February 11, 2011

18th January 2011

Auckland Council

Private Bag 92 300

Auckland 1142



Attention: Mayor Len Brown, Councillor Alf Filipaina, Councillor John Walker

Dear Sirs,

 I believe there needs to a comprehensive investigation by the new Auckland Council, into the revitalisation of theatre and performing arts in Auckland.

 I have been involved in the live entertainment and theatre sector in many different areas, and have for many years been researching and investigating solutions to the limited infrastructure, management and funding aspects of the industry, particularly in Auckland.

There is now an opportunity where by the Super City can truly lead, through vision and by example. There are so many organisations vying for the same limited amount of funding for their projects, (and then requiring more) to the tune of tens of millions of dollars. This includes the management and guardians of venues such as the St James, Mercury, ATC, Q and The Edge who are also seeking funding from the same pot, to either build, restore or maintain these facilities. This “dependence” means that limited funds are distributed by virtue of the perceived worthiness of a project. Large amounts of these funds are often distributed to already established projects and businesses with proven worth. An opportunity exists to commercialise some of these, based on solid research and in turn create more opportunities for funding a greater number of innovative independent projects.

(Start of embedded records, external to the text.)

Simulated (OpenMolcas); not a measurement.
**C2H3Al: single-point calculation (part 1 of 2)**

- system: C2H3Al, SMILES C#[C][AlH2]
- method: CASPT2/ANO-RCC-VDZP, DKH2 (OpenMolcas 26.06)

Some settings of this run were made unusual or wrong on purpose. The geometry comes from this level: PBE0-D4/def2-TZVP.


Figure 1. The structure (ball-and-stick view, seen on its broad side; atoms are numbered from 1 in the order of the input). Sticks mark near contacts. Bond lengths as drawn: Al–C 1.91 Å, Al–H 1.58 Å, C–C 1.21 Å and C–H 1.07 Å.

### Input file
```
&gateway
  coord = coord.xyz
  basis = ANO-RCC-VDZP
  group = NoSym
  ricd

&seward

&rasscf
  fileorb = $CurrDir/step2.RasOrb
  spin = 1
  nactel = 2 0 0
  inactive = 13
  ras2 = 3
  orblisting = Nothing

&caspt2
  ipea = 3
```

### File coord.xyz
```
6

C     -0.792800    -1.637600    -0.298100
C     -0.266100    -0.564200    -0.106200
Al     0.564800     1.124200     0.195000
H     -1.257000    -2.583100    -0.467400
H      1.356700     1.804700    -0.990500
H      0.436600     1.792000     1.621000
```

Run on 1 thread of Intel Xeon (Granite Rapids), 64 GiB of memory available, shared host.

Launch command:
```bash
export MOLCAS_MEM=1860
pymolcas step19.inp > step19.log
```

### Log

We need a collective vision and a holistic approach to the current funding dilemma. We need to investigate the potential commercial opportunities that lay within each of these projects and how best to utilise existing funding pipelines to ensure a sustainable future for theatre and performing arts. This would allow the arts to become the major economic driver it is in other major cities in the world. The new Auckland Council structure is perfect to capitalise on this opportunity because it’s all encompassing nature.

Our industry needs to be competitive, world class, captivating, unified, vibrant, and an economic driver. Currently it is facility driven, individualised, fragmented and doesn’t really register nationally or internationally. The longevity of the industry and the opportunities available to those that work within it will continue to be limited (and getting more so) unless we find genuine solutions that allow for a more commercially viable structure.

We seek to add significant value to Creative NZ funding and the many other funding avenues (many of which are unknown to the industry) through the establishment of a professional layer of business management so the best efforts of our practitioners can be put into their creative projects rather than the seeking of  financial backing. It means we as New Zealanders will see greater range of creativity, not bound by the rigorous requirements of one funding body. And it means the creative arts become a viable option in terms of investment and  long term employment.

 Theatre vs Sport

As an industry we need to be competitive with other industries, the sports industry in particular, as it takes the lion share of the entertainment dollar. The very high profile of sport in New Zealand means that the arts languish in terms of available resources.  As an ex- soccer (football) player myself, like hundreds of thousands of others, I know the limited lifespan we have playing the game we love. We can go on to watch and to train but in terms of active participation, there are serious limitations.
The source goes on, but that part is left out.